Monday, 13 September 2021

The Napoleon of Crime - Ben Macintyre

 


"Thrilling," cries the Telegraph.  "A highly charged thriller!" squeaks the Independent on Sunday.  No it's not.  Anyone who works in the media and writes a book is always going to get quotes for his blurb.  In this case only Macintyre's employer seems to have bothered to read it.  "A well-researched and lively account," says the good old Times, and The Napoleon of Crime is certainly that.  In fact Macintyre's liveliness is adversely effected by the depth of his research.  He thinks Adam Worth, the said Napoleon, is compelling.  He isn't.  A Napoleon of crime is only interesting when he's caught, until which time he is just another inexplicably rich person.  He may or may not have contributed to Conan Doyle's creation of Professor Moriarty, but anyone who has read the stories will tell you he's not very interesting either.

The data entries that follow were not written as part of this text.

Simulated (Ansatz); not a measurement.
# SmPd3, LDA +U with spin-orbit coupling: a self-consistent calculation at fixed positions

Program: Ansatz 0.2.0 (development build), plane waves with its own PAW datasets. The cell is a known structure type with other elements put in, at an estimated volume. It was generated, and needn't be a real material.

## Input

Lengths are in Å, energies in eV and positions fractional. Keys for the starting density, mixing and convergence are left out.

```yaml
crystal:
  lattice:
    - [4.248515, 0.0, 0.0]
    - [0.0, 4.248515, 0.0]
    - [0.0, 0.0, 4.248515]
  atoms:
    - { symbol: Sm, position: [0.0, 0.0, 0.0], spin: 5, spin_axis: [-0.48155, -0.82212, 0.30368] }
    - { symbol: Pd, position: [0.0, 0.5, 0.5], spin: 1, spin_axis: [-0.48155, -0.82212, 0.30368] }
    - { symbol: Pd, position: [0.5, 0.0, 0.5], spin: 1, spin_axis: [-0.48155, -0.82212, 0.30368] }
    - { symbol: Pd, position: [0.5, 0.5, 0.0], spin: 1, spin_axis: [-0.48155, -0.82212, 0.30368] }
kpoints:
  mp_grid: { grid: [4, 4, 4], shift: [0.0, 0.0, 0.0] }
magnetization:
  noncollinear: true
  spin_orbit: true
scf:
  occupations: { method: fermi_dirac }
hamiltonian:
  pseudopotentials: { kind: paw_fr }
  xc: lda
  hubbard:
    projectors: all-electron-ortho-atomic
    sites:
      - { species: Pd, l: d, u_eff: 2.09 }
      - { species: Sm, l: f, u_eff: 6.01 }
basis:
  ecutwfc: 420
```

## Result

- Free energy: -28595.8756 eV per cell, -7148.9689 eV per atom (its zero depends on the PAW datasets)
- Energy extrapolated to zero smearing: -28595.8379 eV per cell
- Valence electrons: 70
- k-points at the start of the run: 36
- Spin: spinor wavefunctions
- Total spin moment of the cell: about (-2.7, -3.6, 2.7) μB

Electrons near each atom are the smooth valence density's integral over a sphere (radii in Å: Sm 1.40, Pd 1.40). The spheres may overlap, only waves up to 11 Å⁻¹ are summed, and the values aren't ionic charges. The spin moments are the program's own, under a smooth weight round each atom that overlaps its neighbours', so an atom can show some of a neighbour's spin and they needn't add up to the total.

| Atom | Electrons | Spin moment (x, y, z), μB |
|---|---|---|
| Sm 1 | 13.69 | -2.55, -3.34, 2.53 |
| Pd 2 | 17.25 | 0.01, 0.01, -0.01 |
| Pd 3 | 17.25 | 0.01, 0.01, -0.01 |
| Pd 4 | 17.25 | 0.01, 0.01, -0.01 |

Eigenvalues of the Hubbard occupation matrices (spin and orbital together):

The thing about Worth is that he did two interesting things - he stole and returned Gainsborough's painting of Georgiana, Duchess of Devonshire, at that time the most expensive painting ever sold at auction.  He stole the painting boldly and personally.  He returned it clandestinely and may even have been paid to do so.  He was never charged with the theft.  Yes, that's really unusual and interesting - but unfortunately the two events are twenty-five years apart.  Twenty-five years in which Worth slowly sank lower and lower.

What Macintyre should have written was the story of the painting, overlaying the rapid rise and painfully slow descent of Worth.  But he has discovered too much detail about Worth in the files of the Pinkerton Detective Agency and just cannot bring himself to sublimate any of it.  Thus the first part of the book, leading up to the theft, is rip-roaring.  Everything after that point is just plain boring. My quote, if anybody wants it for a future edition, would be 'Disappointing.'

Friday, 9 March 2018

Ian Fleming and James Bond - Ben Macintyre

I am a big fan of Ben Macintyre, his books, his TV programmes and his contributions to The Times. This is one of his early, minor works, commissioned in 2008 to mark the 100th anniversary of Fleming's birth.


I am in no sense a fan of James Bond. I read perhaps half the novels as a child and gave up to the films after I fell asleep in Thunderball when I was eight or nine. I suppose I have seen most of the Connery and Moore movies on TV since then. I have seen none of the Dalton, Brosnan or Craig iterations and am very unlikely to now. I have re-read a couple of the books more recently. I remember Diamonds Are Forever and Casino Royale. The former is very flimsy, the latter rubbish. Ian Fleming is not an author I take to in any way.


So I am probably not the target audience for a book about Bond and his creator. Yet I enjoyed it. Macintyre makes no attempt to exaggerate Fleming's literary prowess, he relies on the undeniable fact that with Bond he created a worldwide icon and spawned two industries (film and follow-on books) that continue fifty years after his death. Instead he looks at what made the Bond books successful - chiefly the excitement of international jet-setting and hi-tech gadgetry in the age of postwar austerity. Macintyre uses his encyclopaedic knowledge of historical espionage to identify the originals behind the characters. He covers the basics of Fleming's life, the key moments that saw Fleming in Jamaica with time on his hands the urge to write the spy story to end all spy stories. I could personally have done with a little more about his older brother Peter, also a successful novelist and peripheral spy, and his influence on Ian. At the end of the day Ian Fleming was not an especially pleasant man and Macintyre tells us enough about his better side to leave us satisfied.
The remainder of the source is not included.